Submitted by Martin Armstrong of Armstrong Economics blog,
The title of the next book that needs to be written is not War & Peace, but War and Debt. The interesting complexity of continually borrowing with no intention of ever paying anyone back is a totally modern development post-WWII. This has simply never been done before and governments have no clue what to do. They borrowed previously, but tended to pay back by raising taxes. At least there was some sense of obligation. Today, the national debts are just Ponzi Schemes where they issue new debt to pay off the old. This is one game of musical chairs.

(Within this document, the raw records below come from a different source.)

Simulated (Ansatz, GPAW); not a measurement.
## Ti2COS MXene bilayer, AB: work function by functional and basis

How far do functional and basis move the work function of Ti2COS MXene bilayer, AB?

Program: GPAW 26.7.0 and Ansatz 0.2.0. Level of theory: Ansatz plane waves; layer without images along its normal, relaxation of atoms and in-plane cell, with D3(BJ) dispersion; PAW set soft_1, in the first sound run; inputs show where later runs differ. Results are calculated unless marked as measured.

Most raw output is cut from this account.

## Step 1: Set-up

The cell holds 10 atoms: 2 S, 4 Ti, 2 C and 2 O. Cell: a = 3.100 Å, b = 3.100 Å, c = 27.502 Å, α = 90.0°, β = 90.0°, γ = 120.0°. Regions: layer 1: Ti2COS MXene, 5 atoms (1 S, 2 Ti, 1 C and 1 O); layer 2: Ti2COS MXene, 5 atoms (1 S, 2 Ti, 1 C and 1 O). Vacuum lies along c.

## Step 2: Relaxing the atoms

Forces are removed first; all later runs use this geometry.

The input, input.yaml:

Russia has raised its key interest rate to fight inflation as the rouble weakens in the face of war. These heads of states have been taught the lesson – this is no way to run a government. The key one-week minimum auction repo rate in Russia was increased by 50 basis points to 7.5 percent. There is no possible way for the Bank of Russia to lower the key rate in the coming months, especially since it raised its key rate by 150 bps in March in response to financial instability created by the political crisis in Ukraine.
Standard & Poor’s has cut Russia’s credit rating to BBB-minus, just one notch above junk – or non-investment – level. Moscow responded that politics had played a role in S&P’s decision. However, it was the first downgrade by a major agency following Russia’s annexation of Crimea from Ukraine in March.
What Russia is suddenly discovering is what we have been basing our analysis upon – Capital outflows, The investment capital has been pouring out of Russia since its economy began to weaken last year, along with emerging markets in general. However, adding this tense geopolitical situation between Russia and the West over Ukraine, has produced a mass exodus of capital in the area of $64 billion for the first quarter 2014. This is introducing additional significant capital outflows of both foreign and domestic capital from the Russian economy. We see even Russian Oligarchs moving money to other based currencies and Putin has responded by increases their taxes.
This is a interesting conflict of the old way of empire building and the post-WWII way of always borrowing and never paying anything back. Both the United States and Europe have threatened harsher sanctions against Russia and Putin has responded by sending bombers over Europe to reminded them who they are dealing with.
The capital flight from Russia of about $64 (46 billion euros), will impact its economic growth slowing it down dramatically. Meanwhile, Russia’s central bank has spent billions of US dollars on trying keeping the rouble from falling too fast.
We are entering a completely new era in economics. (1) if countries perceive that their borrowings curtail their ambitions (thus we have a check and balance), however (2) if countries cannot borrow, then they may invade and revert to the old Conquest Model relying upon the spoils of war, which included the confiscation of assets belonging to an adversary. Pictured here is a Georgia note of 1778 backed by assets confiscated from people who supported King George III. The French confiscated the assets of the Catholic Church under Napoleon.
Either Putin backs down, or he asserts the same principles and is then forced to invade in short-order just to economically survive.